Ghost in the woods

Rick Ryckeley's picture

The wind carried the odd crunching sound and the laughter of the little girl past my ear once again. And again I turned around, only to find no one standing there but The Wife with an odd look on her face. Had she now heard it too?

It had been over an hour, and our walk through the woods surrounding the lake had been uneventful — except for the crunching and the laughter. Both had started soon after we entered the woods.

The deeper into the forest we traveled, the more the pine tree canopy above thickened, eventually screening the harsh afternoon sunlight and defusing before reaching the moss-covered ground below. The effect cast the forest in a cool constant twilight. Maybe that’s the condition most favorable for ghosts to visit. For visit us one did.

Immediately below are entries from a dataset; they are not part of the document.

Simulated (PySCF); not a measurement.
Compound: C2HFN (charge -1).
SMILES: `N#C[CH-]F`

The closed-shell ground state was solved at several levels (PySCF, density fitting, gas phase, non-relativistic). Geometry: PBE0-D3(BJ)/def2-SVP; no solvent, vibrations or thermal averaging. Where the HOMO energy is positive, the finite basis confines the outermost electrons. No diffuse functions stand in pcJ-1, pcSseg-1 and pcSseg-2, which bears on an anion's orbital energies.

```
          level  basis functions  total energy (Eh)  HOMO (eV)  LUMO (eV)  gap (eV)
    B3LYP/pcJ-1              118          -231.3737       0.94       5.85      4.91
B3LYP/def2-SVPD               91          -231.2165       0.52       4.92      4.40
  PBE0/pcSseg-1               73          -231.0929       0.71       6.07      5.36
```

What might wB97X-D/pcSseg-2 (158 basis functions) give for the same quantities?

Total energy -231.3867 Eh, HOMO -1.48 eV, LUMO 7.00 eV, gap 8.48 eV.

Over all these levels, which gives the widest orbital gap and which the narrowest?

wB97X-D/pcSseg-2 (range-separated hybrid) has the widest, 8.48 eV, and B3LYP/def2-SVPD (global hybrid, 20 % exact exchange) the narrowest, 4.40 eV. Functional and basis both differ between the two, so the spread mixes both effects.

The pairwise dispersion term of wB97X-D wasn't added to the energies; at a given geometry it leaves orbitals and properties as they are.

The pathway we followed wove through the woods, eventually leading us to a small open field of grass, flattened by deer from evenings past. It was a perfect place for our picnic and a short respite for our ghost. I wouldn’t have thought that ghosts need rest, but they must. What else could explain why the laughter and crunching finally ceased just as we entered the clearing?

Afterwards we continued our walk. Nearing the end of the path, the woods thinned as the lake came back into view. A gentle wind blew, causing diamonds to shimmer and dance on top of the water. We paused to take in the sight. With the pines now behind, the ghost receded back into the woods, waiting for us to revisit her when our busy lives permitted. A hug and a soft kiss on the neck came from behind me. The Wife, she was smiling.

As we drove away, I couldn’t help but wonder. Had anyone else walking through the woods surrounding the 100-acre lake ever been visited by the little girl ghost? Once back home, it was back to the stresses of our lives and time to get ready for the coming day of work. Unbeknownst to me at that moment, my question would be answered later that evening.

I switched off the lights, kissed The Wife goodnight, and settled in for what I thought would be a relaxing night’s sleep. Thinking back on the events at the lake and a perfect afternoon spent with the one I love, sleep slowly started to wash over me. All was again right with the world. The ghost, the crunching, and the laughter were fading.

Then I heard the laughter once again. Only this time it was much closer, much softer, and even a bit sad. I switched on the lights to ask The Wife if she had heard it too, but she was already asleep, a faint smile tugged at the corners of her mouth.

Finally, as sleep reached out and grasped the last conscious thoughts from my mind, I understood. The little ghost from the haunted forest had followed me home, and now lay beside me.

We all have ghosts. They’re our memories from the past, both good and bad, forever part of us. It’s our choice which ones we let visit to enrich our lives, which ones we let pull us down, or which ones we keep hidden away because they’re too painful to be revisited by the living. I think only with age can one truly balance them and discern which are which.

For an hour, The Wife took childhood enjoyment out of crunching pine cones on a walk around the lake. And with each crunch, stress left her body to be replaced by the fond memories of a 6-year-old girl walking in the woods.

We should never forget the joy of being a child. Some ghosts from our past are best kept hidden in plain sight.